Trust to Train and Train to Trust: Agent Training Programs for Safety-Critical Environments


Research Motivation

image-right Artifical Intelligence systems have been able to achieve super-human performance in specific yet complex tasks across diverse problems. If such task specific AI agents can transfer knowledge in a trustworthy manner to humans that aim to add that specific skill, it will hugely benefit “skilled resource” starved environments. There are three fundamental research objectives and one integrated show-case objective in this project. The first objective is to develop agent training programs (ATPs) that train human trainees on all training outcomes, while being trustworthy. This entails developing learning and decision making frameworks for training that are safe, robust and fair (from the perspective of the organization employing the training), while being personalized (training that customizes to learning rate of trainee) and allowing trainees to ask counterfactual (what-if) questions for understanding the impact of alternative responses. To ensure effective generalization to trainees and situations not explicitly considered during development, the second objective is to assess the ATPs on their generalizability. Specifically, this would entail defining and computing trustworthiness scores (from organization’s perspective) of the training algorithms with respect to safety, fairness and robustness. The third objective is to develop feedback (explainable and effective) interfaces to provide in-situ and after training understandable feedback for trainees to improve their performance. Finally, we aim to integrate all three research objectives in show-case projects on training personnel in emergency response and maritime navigation. We will evaluate the trainer performance, w.r.t, safety, fairness, robustness of training; and trainee performance with respect to improvement of trainee capability.
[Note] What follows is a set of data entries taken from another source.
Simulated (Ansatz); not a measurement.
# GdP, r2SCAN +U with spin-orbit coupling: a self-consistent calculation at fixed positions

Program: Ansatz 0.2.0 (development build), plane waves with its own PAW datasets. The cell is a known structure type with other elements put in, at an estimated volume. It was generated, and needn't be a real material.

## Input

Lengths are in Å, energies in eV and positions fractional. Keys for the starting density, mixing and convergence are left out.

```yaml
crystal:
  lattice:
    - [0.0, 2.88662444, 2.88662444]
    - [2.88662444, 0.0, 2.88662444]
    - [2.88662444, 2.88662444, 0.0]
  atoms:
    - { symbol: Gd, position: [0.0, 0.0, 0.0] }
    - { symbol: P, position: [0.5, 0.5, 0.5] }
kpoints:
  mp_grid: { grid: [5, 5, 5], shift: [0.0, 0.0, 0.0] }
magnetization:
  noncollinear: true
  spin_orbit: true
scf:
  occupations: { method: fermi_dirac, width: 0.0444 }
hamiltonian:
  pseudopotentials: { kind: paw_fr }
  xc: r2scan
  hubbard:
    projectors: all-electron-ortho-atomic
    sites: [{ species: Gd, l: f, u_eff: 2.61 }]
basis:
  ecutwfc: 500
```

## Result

While the target is to develop fully trustworthy ATPs, the resulting guarantees on trustworthiness do not generalize due to two reasons: 1) It is computationally infeasible to fully explore the scenario and policy spaces. 2) It is infeasible to consider all possible prior knowledge for trainees. This is due to difficulty in enumerating all trainee behaviors, modelling humans accurately, enumerating all possible environment situations and developing exact methods. Hence, we consider designing trustworthiness scores for ATPs in this research. The goal is to determine whether the training programs satisfy safety, robustness and fairness with respect to the intended learning outcomes of training, irrespective of trainee abilities, modelling errors and environment complexity. As an output of this automated assessment process, we intend to define and compute a trustworthiness vector, which quantifies the trust on the ATPs in terms of safety, robustness and fairness of scenarios as well as training accuracy for different trainees. Such assessment can be used by the organization deploying ATPs to trust the training system as well as aid in official certification processes.

Techniques for trustworthiness assessment are often based on formal methods (FM), i.e., verification with mathematical guarantees, or automated testing (AT), i.e., systematic exploration of the system state space. Exploration of techniques for the trustworthiness assessment of Single and Multi-Agent RL has only recently begun with many open questions. How can we deal with the high dimensional environment state space of RL? How can we identify catastrophic experiences (state updates) for RL? How can we do so efficiently without exploring all possible environment states? How can we verify not only safety but also robustness and fairness across the state space? No existing solution can satisfactorily answer all these questions. To address these challenges, we plan to develop grey-box FM and AT assessment techniques in this research. These techniques would consider a suitable abstraction of the RL agent’s state space to handle scalability issues. The fundamental research contribution in AT would be in developing “surprising” attacks for Single and Multi-Agent RL and quantifying the observed failures into a trustworthiness score. Further, to enable a systematic exploration of the RL agent’s state space, it is then important to develop techniques for determining the sample-size of tests to be performed on the RL agent with corresponding trustworthiness guarantees (size of the initial environment state space to be explored). Addressing this problem, the fundamental research contribution in FM would be to develop techniques for determining these sample-sizes with PAC-like (Probably Approximately Correct) guarantees for trustworthiness properties in Single and Multi-Agent RL. Thus, the complementarity of FM and AT methods will help to derive a reliable score for trustworthiness. While FM will provide probabilistic guarantees on trustworthiness based on a derived test sample-size, AT will use these samples to test and quantify the severity of trustworthiness violations if they occur.